Neural representations often contain information about attributes considered private or should not play a role in
the decision-making process. This problem leads to the question: can we remove such information from neural representations to make the
decision-making process not rely on such information, often spurious, to make such a process fairer and more precise?
This is where the Spectral Attribute RemovaL (SAL) comes to play. SAL erases information from neural representations by projecting
them into a subspace where the correlation between these attributes and the projected representations is minimal. There is a simple
way to do it by “flipping singular value decomposition on its head” – we start with the covariance matrix of the neural representations
coupled with the protected attributes, and then prune away the principal directions (which are found through SVD) with the largest
covariance.
There are limitations to such a method, most notably that the erasing projection is linear. Therefore there might still be
information lurking in the representations that could be adversarially used. One way to partially solve that is by using rich
transformations on the neural representations and see whether, after these transformations, the information is there and can be
removed. This is done through a derivative of SAL, kSAL (for kernelized SAL), which uses kernel methods to create rich
transformations.
Finally, it is often the case that we would like to remove information from a neural representation. Still, we might be
unable to pair each representation with its corresponding attribute during training, as SAL would require. This is where the Assignment-Maximization SAL
algorithm comes in to help us. It helps erase information from neural representations by looking at overall population statistics
(such as the priors of different classes of protected attributes). In two iterative steps, it first (A) assigns each (projected) neural representation
an attribute, and then (M) finds a projection to maximize the correlation between the attributes and the representations. By
iterating between these two steps, not unlike the EM algorithm (but without a log-likelihood function), it aims at finding
an assignment of a protected attribute to each neural representation, which makes them readily available for a final step.

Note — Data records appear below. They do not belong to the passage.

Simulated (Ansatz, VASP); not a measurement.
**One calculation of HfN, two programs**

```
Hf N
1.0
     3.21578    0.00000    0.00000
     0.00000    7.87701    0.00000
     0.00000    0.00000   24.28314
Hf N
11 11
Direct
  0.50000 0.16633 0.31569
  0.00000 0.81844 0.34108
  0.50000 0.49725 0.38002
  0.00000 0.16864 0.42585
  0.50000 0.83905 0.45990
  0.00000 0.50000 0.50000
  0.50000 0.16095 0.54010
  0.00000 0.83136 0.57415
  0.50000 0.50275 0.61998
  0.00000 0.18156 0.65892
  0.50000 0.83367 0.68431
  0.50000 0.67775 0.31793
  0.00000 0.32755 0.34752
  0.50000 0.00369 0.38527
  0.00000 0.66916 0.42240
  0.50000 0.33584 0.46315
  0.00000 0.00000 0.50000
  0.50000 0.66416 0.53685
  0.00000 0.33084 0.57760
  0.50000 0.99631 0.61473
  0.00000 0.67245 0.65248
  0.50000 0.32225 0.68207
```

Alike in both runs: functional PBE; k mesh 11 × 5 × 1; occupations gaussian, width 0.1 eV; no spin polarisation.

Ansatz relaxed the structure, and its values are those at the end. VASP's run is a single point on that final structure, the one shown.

The figure below illustrates the impact of SAL on word representations and, specifically, its effectiveness in removing gender information
from a profession classification dataset. This is a dataset that demonstrates the problem of relying on gender attributes when predicting
from a biography what the profession of the person in the biography is.
We examined how similar gender-stereotypical words (male and female) are with respect to each word in their profession cluster - male(blue)/female(red)
associated words before and after we applied SAL on the representations. Similarly, we calculated inter-cluster similarity. A score
higher than one means the similarities are higher after we use SAL, and a lower than one means the similarities are lower.
Our analysis revealed that, on average, words become less similar to others in their corresponding profession cluster and more similar to words
in the opposite cluster after applying SAL, making it more challenging for classifiers to use gender-related information for profession
classification where biased prediction may lead to unfair automated hiring procedure.